The retained austenite will also have another effect on the carburized steel – tensile strength (depending once again on the steel chemistry). A decline in the tensile strength as well as the impact strength will be seen.
One of the primary considerations for the use of carburized steel is the fact that it can be carburized and quenched to form a hard-wearing surface. The formed case is an excellent wear-resisting surface. Although the wear surface will not last forever, it will resist wear providing that the core hardness will be able to support the formed case.
The formed case will generally be comprised of martensite with some small spheroidized carbides. Any heat generation by friction that may develop during the face contact of the carburized component and the article that is likely to cause wear to it will begin to encourage carbide precipitation and some softening of the surface hardness. This can also be further aggravated by surface roughness. So, it becomes an important issue to decompose and stabilize the retained austenite.
How then do we control the formation of retained austenite?
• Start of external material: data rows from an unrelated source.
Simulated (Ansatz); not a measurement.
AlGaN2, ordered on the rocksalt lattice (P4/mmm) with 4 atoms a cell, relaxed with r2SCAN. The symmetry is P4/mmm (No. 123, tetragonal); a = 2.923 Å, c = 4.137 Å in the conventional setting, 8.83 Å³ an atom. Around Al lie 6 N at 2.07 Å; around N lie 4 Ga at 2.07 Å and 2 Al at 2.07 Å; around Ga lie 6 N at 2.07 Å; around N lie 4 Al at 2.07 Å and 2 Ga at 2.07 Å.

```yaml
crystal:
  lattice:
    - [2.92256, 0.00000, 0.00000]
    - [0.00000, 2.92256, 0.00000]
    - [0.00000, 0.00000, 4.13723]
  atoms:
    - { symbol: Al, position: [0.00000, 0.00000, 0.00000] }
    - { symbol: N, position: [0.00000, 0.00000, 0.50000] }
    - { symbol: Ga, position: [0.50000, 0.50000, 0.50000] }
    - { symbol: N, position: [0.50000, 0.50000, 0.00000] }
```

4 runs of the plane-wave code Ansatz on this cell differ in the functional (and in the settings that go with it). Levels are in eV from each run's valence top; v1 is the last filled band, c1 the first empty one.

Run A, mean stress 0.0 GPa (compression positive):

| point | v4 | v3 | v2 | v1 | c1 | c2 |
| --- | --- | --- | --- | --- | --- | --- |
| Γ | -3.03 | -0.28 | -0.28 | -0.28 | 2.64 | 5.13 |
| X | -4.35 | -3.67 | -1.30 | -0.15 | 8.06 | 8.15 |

It is very necessary to control as many of the process parameters as possible. Those parameters can include (but are not limited to):
- Carburizing temperature
- Carburizing time at temperature
- Process atmosphere carbon control
- Prior heat treatment
- Case austenitizing temperature
- Quench-medium temperature
- Final tempering temperature
For atmosphere carburizing, there are a number of ways to control the carbon potential. They are dew-point analysis, shim analysis and oxygen probe. The other two methods of carburizing with control would be plasma ion carburizing and low-pressure (vacuum) carburizing.
The last two methods will be reliant on acquired empirical data based upon surface area. The process of low-pressure carburizing is the current state of the art of carburizing. Atmosphere carburizing is still a viable process consideration, particularly when some of the industrial gas companies are now able to reduce the risk of grain-boundary oxidation at the carburized surface.
If retained austenite is considered to be a problem to a carburized component, refrigeration treatment should be introduced as a matter of course on completion of the carburizing procedure and the case austenitize and quench.